Lab Sheet 5
Understanding the Concept of Friend Function/Class and Operator Overloading

 

Friend Function and Class

In some cases you need to access the private data members of a class from non member functions. In such situations you must declare the function as friend function of the class. This friend function seems to violate the data hiding feature of OOP concept. However, the function that accesses private data must be declared as friend function within the class. With friend functions data integrity is still maintained.

Sometimes you may need to make, one or all the member functions of a class friend to other class. For that we declare class or member function as the friend to the other class so that one or all the member functions of the declared class will be friend to the class within which it is declared.

Example:

class breadth;

class length

{

private:   

      ......

public:

      ......

friend int add(length, breadth);    //friend function declaration

};

class breadth

{

private:

      ......

public:

      ......

friend int add(length, breadth);    //friend function declaration

};

int add( length l, breadth b) { }

 

Operator Overloading

We have already studied that we can make user defined data types behave in much the same way as the built-in types. C++ also permits us to use operators with user defined types in the same way as they are applied to the basic types. We need to represent different data items by objects and operations on those objects by operators. Operator can be overloaded for those different operations. Most programmers implicitly use overloaded operators regularly. For example, the addition operator (+) operates quite differently on integers, float and doubles and other built-in types because operator (+) has been overloaded in the C++ language itself. Operators are overloaded by writing a function definition as you normally would, except that the function name now becomes the keyword operator followed by the symbol for the operator being overloaded. Operator overloading provides a flexible option for the creation of new definitions for most of the C++ operators for your class.

Syntax

<return type> operator <operator_symbol> ( <parameters> )
{
      <statements>;
}

example:

      complex operator + (complex c1,complex c2)
{
    return complex(c1.real+c2.real,c1.imag+c2.imag);
}

Exercises

1. Write a class for instantiating the objects that represent the two-dimensional Cartesian coordinate system.

A.      make a particular member function of one class to friend function in another class for addition

B.       make other three functions to work as a bridge between the classes for multiplication, division and subtraction.

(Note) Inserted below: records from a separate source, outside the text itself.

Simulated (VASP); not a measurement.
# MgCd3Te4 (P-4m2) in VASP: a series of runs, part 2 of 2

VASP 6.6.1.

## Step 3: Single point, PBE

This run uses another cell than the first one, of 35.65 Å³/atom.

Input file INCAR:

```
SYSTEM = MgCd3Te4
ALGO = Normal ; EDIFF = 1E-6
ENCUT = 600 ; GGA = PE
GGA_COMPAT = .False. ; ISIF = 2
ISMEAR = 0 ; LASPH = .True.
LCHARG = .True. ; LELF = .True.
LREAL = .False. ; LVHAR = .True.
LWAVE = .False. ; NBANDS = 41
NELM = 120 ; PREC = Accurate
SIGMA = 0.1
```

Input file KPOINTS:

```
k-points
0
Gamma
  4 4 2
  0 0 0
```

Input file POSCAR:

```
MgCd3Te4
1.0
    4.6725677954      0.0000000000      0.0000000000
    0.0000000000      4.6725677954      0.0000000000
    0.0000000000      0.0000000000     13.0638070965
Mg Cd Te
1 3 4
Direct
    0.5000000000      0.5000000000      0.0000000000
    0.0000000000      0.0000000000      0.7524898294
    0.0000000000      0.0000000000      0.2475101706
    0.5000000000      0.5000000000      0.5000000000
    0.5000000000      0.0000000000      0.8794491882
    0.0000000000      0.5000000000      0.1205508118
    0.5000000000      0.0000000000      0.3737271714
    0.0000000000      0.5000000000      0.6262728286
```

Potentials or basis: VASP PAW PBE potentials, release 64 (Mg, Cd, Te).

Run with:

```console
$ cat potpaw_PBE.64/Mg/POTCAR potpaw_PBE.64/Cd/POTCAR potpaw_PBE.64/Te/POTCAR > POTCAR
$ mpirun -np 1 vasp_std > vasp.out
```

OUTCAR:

C.       Also write a small program to demonstrate that all the member functions of one class are the friend functions of another class if the former class is made friend to the latter.

      Make least possible classes to demonstrate all above in single program without conflict.

2.        Write a class to store x, y, and z coordinates of a point in three-dimensional space. Using operator overloading, write friend functions to add, and subtract the vectors.

3.        Compare the two object that contains integer values that demonstrate the overloading of equality (==), less than (<), greater than (>), not equal (!=),greater than or equal to (>=) and less than or equal to(<=) operators.

4.      Write a class Date that uses pre increment and post increment operators to add 1 to the day in the Date object, while causing appropriate increments to the month and year (use the appropriate condition for leap year). The pre and post increment operators in your Date class should behave exactly as the built in increment operators.